Day 1: Bude to Crackington Haven
Anyone who has read any of my previous reviews will be aware that my son and I (with other family members when possible) are attempting to walk the whole of the South West Coastal Path. We have had 4 trips down to the West Country so far and in October this year we decided to get in another few days walking before we the weather got bad.
The rail connections in that part of Cornwall are so bad that we decided to drive down this time. We had finished our last walk in Bude so we found somewhere to leave the car for 4 days and headed off. The weather was almost spring like which was a nice surprise and today we were planning on walking from Bude to Crackington Haven which is about 9.8 miles.
The first 3.5 miles to Widemouth Bay were fairly easy and we were just following the cliff top path and enjoying the wonderful scenery as usual but then it got much harder. The path got much more narrow and rough and we came upon some really steep valleys. The hardest was Scrade where the hill was almost vertical and once you got to the bottom you had another almost vertical hillside to take you up the other side! I had invested in a new walking pole as I had been having a few problems with my knee when I went downhill. I have to say the walking pole was a wonderful help and I can’t imagine why I haven’t thought of getting one before! It gives such support as you go downhill and is also a great help when you are trying to climb upwards too!
I think Scrade was the hardest climb I have come across so far on the S W Coastal Path. I really felt at one point that I might faint, it was such hard going but it is amazing, once you reach the other side of the valley, how much better you feel. En route we had passed an 1830’s storm tower on Compass Point (this is actually known as the Tower of The Winds after the Temple of The Winds in Athens). The guide book said we might see grey seals along this route but unfortunately we didn not spot any. We saw the impressive folded strata of Millock Cliffs and passed through Chipman Valley which is locally called Butterfly Valley because of the many red admirals and other butterflies found here (and even though it was late October, we did see quite a lot of them!)

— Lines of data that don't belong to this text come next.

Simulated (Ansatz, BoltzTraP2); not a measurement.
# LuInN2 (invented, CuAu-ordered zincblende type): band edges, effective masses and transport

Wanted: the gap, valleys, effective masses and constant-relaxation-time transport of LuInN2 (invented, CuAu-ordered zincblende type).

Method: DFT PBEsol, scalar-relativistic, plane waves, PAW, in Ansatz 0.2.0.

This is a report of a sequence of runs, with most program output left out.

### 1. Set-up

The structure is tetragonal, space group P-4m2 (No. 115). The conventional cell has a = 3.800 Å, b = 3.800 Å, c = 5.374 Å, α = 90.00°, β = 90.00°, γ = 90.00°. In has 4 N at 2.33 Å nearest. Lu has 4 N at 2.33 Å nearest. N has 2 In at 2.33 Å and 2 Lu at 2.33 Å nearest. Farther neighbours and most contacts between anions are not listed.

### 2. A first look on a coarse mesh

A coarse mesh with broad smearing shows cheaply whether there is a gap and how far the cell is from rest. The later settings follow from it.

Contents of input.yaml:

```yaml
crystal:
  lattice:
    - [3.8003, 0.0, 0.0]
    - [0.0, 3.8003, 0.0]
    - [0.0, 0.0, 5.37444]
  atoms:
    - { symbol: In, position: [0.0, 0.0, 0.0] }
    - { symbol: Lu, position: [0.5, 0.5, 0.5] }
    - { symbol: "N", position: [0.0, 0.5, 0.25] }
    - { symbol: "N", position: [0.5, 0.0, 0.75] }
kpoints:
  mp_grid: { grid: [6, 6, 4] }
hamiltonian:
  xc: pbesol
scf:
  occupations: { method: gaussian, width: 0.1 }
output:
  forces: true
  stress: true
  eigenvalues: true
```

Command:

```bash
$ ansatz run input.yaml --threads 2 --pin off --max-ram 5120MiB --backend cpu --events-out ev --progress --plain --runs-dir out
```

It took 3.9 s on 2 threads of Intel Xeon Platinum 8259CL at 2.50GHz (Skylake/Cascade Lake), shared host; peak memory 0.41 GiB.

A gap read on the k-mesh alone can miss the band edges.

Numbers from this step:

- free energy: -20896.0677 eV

We also passed through Dizzard Woods where they have dwarf oak trees (stunted by the force of the Atlantic winds). Supposedly there are rare lichens and mosses here but we weren’t quite sure what we were looking for so I am not sure if we saw any or not! Dizzard Wood is supposed to be a remnant from the prehistoric wood that once covered the entire country.
We arrived at Crackington Haven as the sun was going down and it was quite beautiful as we descended the steep hill into the town. The orange sky behind the dark rocks was breathtaking. Our overnight stay was in The Coombe Barton Inn and it was wonderfully cosy and comfortable. We had a great meal (and the odd glass of wine) in the dining room and had a very pleasant night. I would highly recommend this hotel for both walkers and non walkers. It was extremely hospitable.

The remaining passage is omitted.